Agonizing over U.S. job losses often overlooks a primary cause of the problem: America's severe trade deficit. Since the 1970s, U.S. imports have exceeded exports every year.
"This deficit, now the world's largest, kills jobs. It urgently needs to be fixed," write Donald L. Barlett and James B. Steele in their new book, The Betrayal of the American Dream. "It's time our trade policy was asked to serve the interests of all Americans -- not just the markets and the people who control those markets."
Barlett and Steele, who have won two Pulitzer Prizes for their analytical reporting, believe Congress must limit imports whose manufacture is subsidized by governments, like China, and require those foreign nations to lower barriers that impede U.S. products.
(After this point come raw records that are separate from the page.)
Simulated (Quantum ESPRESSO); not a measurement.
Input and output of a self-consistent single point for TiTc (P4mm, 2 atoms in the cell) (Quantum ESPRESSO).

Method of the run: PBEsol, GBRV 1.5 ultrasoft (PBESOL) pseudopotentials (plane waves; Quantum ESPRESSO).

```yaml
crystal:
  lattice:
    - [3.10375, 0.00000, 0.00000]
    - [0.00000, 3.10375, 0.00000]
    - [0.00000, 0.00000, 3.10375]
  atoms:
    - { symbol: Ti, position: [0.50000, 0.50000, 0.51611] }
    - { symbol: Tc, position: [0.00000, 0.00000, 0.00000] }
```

Unfortunately, corporate lobbyists and corporate campaign donations are so powerful that Republicans and Democrats alike in Congress routinely vote to protect interests of major corporations, not the interests of average American workers.
Current warnings about the "fiscal cliff," for example, often ignore policies that moved millions of American jobs overseas, hurting U.S. workers, small businesses and local communities.
The "outsourced" American jobs are not just unskilled ones, but an increasing number of high-tech and engineering jobs -- another fact overlooked in most debates, Barlett and Steele point out.
The Alliance for American Manufacturing -- a coalition of major manufacturers, steel companies and the United Steelworkers -- makes the same point. "Cheap imports made in unsafe, low-wage factories overseas are not improving the fortunes of American's least fortunate, much less its middle class," the AAM said in a 2009 book of essays.
"Manufacturing is the engine of economic growth, not financial wizardry," Richard McCormick wrote in the book.
In 2010, America shipped 7 percent of its exports to China, while China shipped 23 percent of its total exports to the United States. Between 2000 and 2010, America's trade deficit with China more than tripled, according to a congressional report.
Solutions to America's debt crisis won't be simple. But it is time to stop talking about cures such as cutting Social Security benefits. Social Security has not used one penny of money from any source other than people who paid into it throughout their working lives.
It is time to start focusing on issues like "free trade" agreements -- backed by Republican and Democratic leaders -- that undercut the economy and the lives of millions of American workers.